45: Moods, Vol. 5. “Lullaby In Rhythm,” “There’ll Never Be Another You” b/w “All the Things You Are,” “Moonlight In Vermont” by Marian McPartland. Savoy XP 8108. Recorded in New York City, 12/22/52 (Side B) and 4/27/53 (Side A).

Image courtesy of The Rodgers & Hammerstein Archive of Recorded Sound.

Image courtesy of The Rodgers & Hammerstein Archive of Recorded Sound.

Born in a small town in Southeastern England in 1918, Marian McPartland started playing piano at the age of three. She was encouraged to learn the violin at the age of eight—perhaps because her parents weren’t thrilled about her love of Jazz and they hadn’t heard of jazz violinist Joe Venuti—but she continued to spend all of her free time at the keys. Marian studied classical music at the Guildhall School of Music and Drama, but quit in 1938 to join a four piano vaudeville act run by Billy Mayerl.

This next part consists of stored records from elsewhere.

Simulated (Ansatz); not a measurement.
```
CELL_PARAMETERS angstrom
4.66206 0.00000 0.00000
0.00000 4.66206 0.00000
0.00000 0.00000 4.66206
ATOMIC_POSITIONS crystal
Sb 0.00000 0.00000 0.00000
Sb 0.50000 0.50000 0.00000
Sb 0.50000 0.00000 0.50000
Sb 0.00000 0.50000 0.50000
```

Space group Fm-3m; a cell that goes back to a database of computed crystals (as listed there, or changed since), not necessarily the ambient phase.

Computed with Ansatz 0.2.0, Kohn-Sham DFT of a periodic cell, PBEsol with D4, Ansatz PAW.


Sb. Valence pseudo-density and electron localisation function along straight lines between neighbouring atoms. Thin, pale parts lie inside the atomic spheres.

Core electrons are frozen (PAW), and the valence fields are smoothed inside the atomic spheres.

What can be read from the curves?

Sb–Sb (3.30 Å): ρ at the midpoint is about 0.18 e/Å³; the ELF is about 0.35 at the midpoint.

The piano quartet was a hit and continued to perform over the course of the war, entertaining both British and American troops, courtesy of the USO. She met her husband, cornetist Jimmy McPartland, in a show in Belgium in 1944. They were soon wed, and moved to Jimmy’s native Chicago. Marion continued to play, and the couple’s move to New York City in 1949 would soon prove to be a good career choice. Jimmy encouraged Marian to form her own trio, which played at clubs like The Embers and Hickory House. A recording contract with Savoy Records came in 1951.

This extended play 45 shows Marian at a bit of a crossroads, at least in terms of personnel. “Moonlight In Vermont” features the rhythm section of Eddie Safranski (bass) and Don Lamond (drums). 

Able accompaniment for a lovely, understated melody from McPartland. Four months later, she was back in the studio, but this time with Bob Carter on bass and Joe Morello on drums.

Granted, “There’ll Never Be Another You” is inherently more lively than “Moonlight In Vermont,” but the improvement is clear—the interplay between Carter and Morello is more fluid, more inventive. McPartland was especially taken with the playing of Morello, who had just moved to New York City a few months before. Her first impression: “He played with a loose, easy feeling interspersed with subtle flashes of humor reminiscent of the late Sid Catlett. Everyone knew that here was a discovery.”

Here’s another tasty McPartland/Morello collaboration, this time from her 1956 album After Dark, on Capitol Records—”I Could Write a Book.”

Marian was not afraid to try something new if she felt like it. 1963’s Bossa Nova and Soul saw her playing a Wurlitzer Electric Piano on a couple of numbers, including this take on “Love For Sale.”

The following year saw the debut of McPartland’s program on New York radio station WBAI, which gave her a forum for conversation and duets with other musicians. It would eventually become NPR’s Piano Jazz, which ran from 1978-2011. Here’s a 1984 recording with Dave Brubeck; presumably, Marian had forgiven Dave for luring Joe Morello away from her.

In 2005, she had Steely Dan on the show, and sat in for this soulful version of “Hesitation Blues.”

Just before turning 90, Marian had written and staged a production of her opera based on the life of environmentalist Rachel Carson. She was still going strong on the radio, too—many episodes were released as albums—and still recording her own music. Here’s the title track from her album “Twilight World.”

Marian MacPartland was known for her musical dexterity, taste, and ingenuity. She was also known for introducing listeners to a myriad of artists that they might not have otherwise heard, and for that, we owe her a great debt. She died last August, at the age of 95.